Auk and Seal: Zotero and R: automatically find relevant scientific articles with the Microsoft Academic Search API

Zotero is a powerful scientific-article manager that is part of my 'cannot-live-without' toolbox for research. Its one drawback compared to ReadCube or Mendeley is the lack of a 'find relevant articles' engine to smartly expand your library. But, unlike the aforementioned rivals, Zotero is an open-source project, and is naturally hackable and open to exploration with programs such as R. To make up for the deficiency, I made a script that i) provides R access to your Zotero database; ii) loops through articles and finds them online via the Microsoft Academic Search API; iii) finds the references and 'cited by' articles; iv) and outputs html files with links to Google Scholar, dx.doi.org, and the publisher's website to make it as easy as possible to get high-relevancy articles into Zotero.
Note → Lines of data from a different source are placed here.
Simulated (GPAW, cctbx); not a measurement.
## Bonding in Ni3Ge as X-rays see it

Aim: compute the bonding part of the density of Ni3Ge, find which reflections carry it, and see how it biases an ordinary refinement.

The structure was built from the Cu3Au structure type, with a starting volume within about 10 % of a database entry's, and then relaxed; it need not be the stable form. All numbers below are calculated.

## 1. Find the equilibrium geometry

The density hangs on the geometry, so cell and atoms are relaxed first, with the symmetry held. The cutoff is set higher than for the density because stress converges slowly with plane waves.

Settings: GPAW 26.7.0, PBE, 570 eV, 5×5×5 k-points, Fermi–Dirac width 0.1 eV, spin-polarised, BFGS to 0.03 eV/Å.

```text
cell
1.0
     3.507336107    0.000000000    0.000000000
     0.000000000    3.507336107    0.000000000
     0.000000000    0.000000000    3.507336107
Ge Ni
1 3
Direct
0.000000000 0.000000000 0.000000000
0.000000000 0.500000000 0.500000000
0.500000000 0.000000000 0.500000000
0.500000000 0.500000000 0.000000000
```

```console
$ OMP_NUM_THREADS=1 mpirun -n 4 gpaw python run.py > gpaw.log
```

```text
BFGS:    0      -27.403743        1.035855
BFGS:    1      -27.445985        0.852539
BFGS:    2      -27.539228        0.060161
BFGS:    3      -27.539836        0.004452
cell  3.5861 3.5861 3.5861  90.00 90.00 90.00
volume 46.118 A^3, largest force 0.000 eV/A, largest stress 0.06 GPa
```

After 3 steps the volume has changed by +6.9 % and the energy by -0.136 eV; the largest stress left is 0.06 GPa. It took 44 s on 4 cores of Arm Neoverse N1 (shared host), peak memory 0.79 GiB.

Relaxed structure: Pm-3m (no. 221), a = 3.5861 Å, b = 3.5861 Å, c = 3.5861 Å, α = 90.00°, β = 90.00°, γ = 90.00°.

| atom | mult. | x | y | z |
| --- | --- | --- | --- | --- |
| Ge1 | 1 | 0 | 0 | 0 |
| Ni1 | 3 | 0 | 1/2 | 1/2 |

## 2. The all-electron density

The principle is simple: find articles that are most frequently cited by the authors in your Zotero database (and which you haven't yet read) and find other articles that cite the articles in your database. Rather than using keyword similarity algorithms, this script just assumes that Authors who think and read similarly as you do probably know what's relevant.

Below is the code which can be yanked to your R terminal. There is one source-code file that should be downloaded into your working directory (download from here) and called: "SQL_zotero_query.txt" (thank you Royce). The sections which need to be customized are the location of: a) your Zotero database folder (which has zotero.sqlite) and b) the folder to save the output html files. If you use this frequently, you should also get your own free MSA API key (mine is provided below but has limited amount of queries allowed).

Enjoy! Please send me any suggestions and questions!

# Microsoft Academic Search API (please get your own)

  apikey <- "88cab0fa-2dd9-4eef-9d07-67d4e0a5c933"

  options(gsubfn.engine = "R")

  library(sqldf)

  library(RSQLite)

  library(rjson)

#  WORKING DIRECTORIES AND WHERE TO FIND ZOTERO, etc

  stem <- ifelse(Sys.info()['sysname']=="Linux","//home/rob","C:/Users/Rob") # your user directory

  msadir <- paste(stem,"/Documents/",sep="") # working directory

  setwd(msadir)

  zot_db <- paste(stem,"/Documents/Literature/zotero.sqlite.bak",sep="") # zotero original databaset to copy

  file.copy(from=zot_db, to=msadir, overwrite=TRUE) # notice backup of zotero databse

  db <- paste(msadir,"/zotero.sqlite.bak",sep="")

# SQL command

  SQLquery_txt_fname <- paste("SQL_zotero_query.txt",sep="") # source code for sqlcommand

  SQLquery_txt <- readLines(SQLquery_txt_fname)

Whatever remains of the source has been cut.